Why diversity and inclusion, and who am I to talk about it?

I recognize that this can be a sensitive topic and a conversation that some people avoid stepping into because it can be uncomfortable, people don’t want to say the wrong thing, and it’s rarely an emotionally neutral subject.

I want to acknowledge that I am a white, straight, cisgendered, privileged, 'successful’ male and that I am not the world's foremost expert on diversity and inclusion by any means. This is a topic that I am passionate about and I, like anybody, am a work in progress. For me, this conversation (both for myself and for organizations) is not about knowing everything and having all the answers. It's about learning, asking, listening, and constantly being in a space of wanting to acknowledge and illuminate our own blindspots and unconscious bias, and continuously do better.

This month I’ll be sharing some resources, perspectives, and tools that I think are useful for teams and individuals to spark great conversations, gain more perspective, and take action around D&I.

Laying the groundwork.

There are three aspects that I want to address to lay the foundation for these conversations this month:

1. We all have blindspots: you don’t know what you don’t know.

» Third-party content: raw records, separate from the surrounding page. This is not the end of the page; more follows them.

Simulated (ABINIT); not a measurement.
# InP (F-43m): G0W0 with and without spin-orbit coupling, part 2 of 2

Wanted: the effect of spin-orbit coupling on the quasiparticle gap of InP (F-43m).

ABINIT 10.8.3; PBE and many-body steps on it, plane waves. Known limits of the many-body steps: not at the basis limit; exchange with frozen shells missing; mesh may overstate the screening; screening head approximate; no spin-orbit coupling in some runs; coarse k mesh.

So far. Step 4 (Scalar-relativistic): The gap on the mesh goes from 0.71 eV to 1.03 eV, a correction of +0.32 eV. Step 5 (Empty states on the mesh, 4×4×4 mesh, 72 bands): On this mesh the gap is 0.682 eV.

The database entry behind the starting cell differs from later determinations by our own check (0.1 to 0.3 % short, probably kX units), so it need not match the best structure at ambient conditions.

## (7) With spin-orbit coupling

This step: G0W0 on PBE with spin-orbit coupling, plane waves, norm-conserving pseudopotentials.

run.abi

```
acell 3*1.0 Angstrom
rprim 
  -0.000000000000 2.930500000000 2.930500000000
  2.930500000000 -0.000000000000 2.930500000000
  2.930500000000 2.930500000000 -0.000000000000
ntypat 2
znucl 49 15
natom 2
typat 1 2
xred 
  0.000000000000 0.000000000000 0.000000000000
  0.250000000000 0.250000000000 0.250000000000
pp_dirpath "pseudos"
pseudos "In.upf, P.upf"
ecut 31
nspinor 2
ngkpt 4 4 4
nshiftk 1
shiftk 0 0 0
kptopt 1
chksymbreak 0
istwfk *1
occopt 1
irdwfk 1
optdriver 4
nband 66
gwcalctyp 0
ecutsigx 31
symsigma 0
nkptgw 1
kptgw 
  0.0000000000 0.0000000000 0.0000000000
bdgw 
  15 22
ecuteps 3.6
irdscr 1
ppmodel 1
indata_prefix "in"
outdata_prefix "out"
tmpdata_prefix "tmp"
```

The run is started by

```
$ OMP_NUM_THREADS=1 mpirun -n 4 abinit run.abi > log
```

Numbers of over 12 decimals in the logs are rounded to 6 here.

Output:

There is an excellent book that I highly recommend for every leader, employee, and human to read called “What If I Say The Wrong Thing?” by Vernā Myers. It is an excellent resource for these conversations. Just one of many things that she puts very simply and eloquently in her book is the concept of “structural exclusion.” She provides an excellent example that puts it very clearly into perspective.

Her example is that 50 - 75 years ago, the people who designed and built buildings, public transit, city blocks and public spaces did not have physical disabilities. As a result, they designed and built structures and systems that made sense for them and the way they moved through the world. For many of us, that infrastructure now is just something that we're used to.

However, for somebody who is in a wheelchair, for example, there are elements of that infrastructure that create barriers that most of us are not aware of on a day to day basis. For example, while you're shopping in a grocery store, it's not likely to cross your mind that 75% of items in that store may not be accessible to somebody who's in a wheelchair. Due to the fact that it doesn’t impact you and your experience, it’s naturally not something that you would be aware of or give any thought to.

That is a perfect example of a critical element of this conversation, which is to acknowledge the fact that we all have blindspots. We don't see what we don't see because we all have our own experience and perspective as we navigate the world and our place in it.

We don’t see what we don’t see because we all have our own experience and perspective as we navigate the world and our place in it.

Once we become aware of these types of things, it broadens and shapes our understanding and perspective of the world. The next time you’re in a grocery store, you might remember this example and become very aware of it. This is a very visible, physical example of barriers and blindspots that’s easy to relate to and understand.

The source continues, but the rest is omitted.